In the first half of the twentieth century, cricket laid claim to being the national sport. For a start, it was longer established than any other team spectator sport (though horse racing was far longer established). It was also played across all of England and Wales, as well as being surprisingly popular in Scotland and, even, parts of Ireland. It was also played by all classes. Before the Great War, WG Grace had been the most famous sportsman in Britain. Between the wars, the most famous cricketer would be Jack Hobbs, seen above with his long time opening partner, Herbert Sutcliffe.
Hobbs was a professional. One of the things that made cricket unusual between the wars was that it was both a professional and amateur sport at the highest level. That did not mean equality. Gentlemen, as the amateurs were known were inevitably those whose socio-economic status enabled them to not require pay. Players, the professionals, were working class men who had to be paid if they were going play a game that at the top level (with three-day county matches and five-day tests making summer work impossible). Gentlemen and players had separate hotel rooms, even hotels, separate entrances; gentlemen were addressed by their inferiors as Mr or Sir. Most of all, only gentlemen could captain a side. To become captain the professional Wally Hammond became amateur, given a job with Marshall Tyres to, in reality, play cricket; Hobbs was a professional, but he believed in gentlemen captains. As late as 1947 Gubby Allen was brought out of retirement to captain England because no suitable gentlemen was up to it; it wasn’t until the 1950s that Len Hutton became the first professional captain, and it needed a string of disastrous defeats to make that happen. Times were changing though: Sir Jack Hobbs became the first professional sportsman to win a knighthood. Sport was respectable and a growing national obsession, fed and feeding press, cinema newsreel and a radio.

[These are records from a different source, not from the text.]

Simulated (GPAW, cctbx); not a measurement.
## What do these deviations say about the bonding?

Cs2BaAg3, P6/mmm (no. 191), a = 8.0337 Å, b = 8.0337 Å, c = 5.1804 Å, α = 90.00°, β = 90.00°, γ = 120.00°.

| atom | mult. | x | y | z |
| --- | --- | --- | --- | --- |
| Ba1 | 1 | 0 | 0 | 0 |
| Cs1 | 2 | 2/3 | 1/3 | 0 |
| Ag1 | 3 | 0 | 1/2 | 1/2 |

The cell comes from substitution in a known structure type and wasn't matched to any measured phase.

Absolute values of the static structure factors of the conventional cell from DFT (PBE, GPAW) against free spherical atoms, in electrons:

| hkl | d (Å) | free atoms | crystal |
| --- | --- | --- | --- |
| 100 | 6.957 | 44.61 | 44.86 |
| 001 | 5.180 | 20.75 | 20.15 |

The greatest star of them all wasn’t English: the greatest batsman of them all, Australia’s Don Bradman, made his test debut in 1928. Bradman was a one off, a sporting genius. In Australia’s 1930 tour of England he scored 2,960 runs (at an average of 98.66). In the five tests he scored 974 runs, including 309 in one day in the third test at Leeds. At other times he set a first class record of 452 not out, or made 100 off three eight-ball overs:
It was in the last test of that 1930 series that some thought they detected an Achilles heel: Bradman struggled against short-pitched bowling in that Oval test (mind you, he did score 232). This led England, under the captaincy of Douglas Jardine, to adopt a technique common in county cricket, leg theory, with fast short pitched bowling from the Nottinghamshire duo of Harold Larwood and Bill Voce. These were very much players from the Notts’ coalfields, the epitome of the hard nosed (and hard drinking) professionals. Larwood, in particular, was very fast. With the series square, the third test on a pacy Adelaide pitch saw England employ body line, as the Australians coined the new tactic, with a vengeance.
Ironically, when Australia’s captain Bill Woodfull was hit, England were not deploying the leg-side filed that body line required. However, with the very next ball, they were. When the England tour manager enquires after Woodfull’s health later, the Australian captain (who maintained a dignified public silence over the matter) famously told him that ‘There are two teams out there, one is playing cricket. The other is making no attempt to do so.’ When his remarks leaked out, a bitter controversy was ignited, evening being held by some to have damaged political and relations between Britain and Australia.
Can there be any better evidence of the way in which sport had by the assumed the position it has occupied ever since in popular culture and national life? Sport mattered.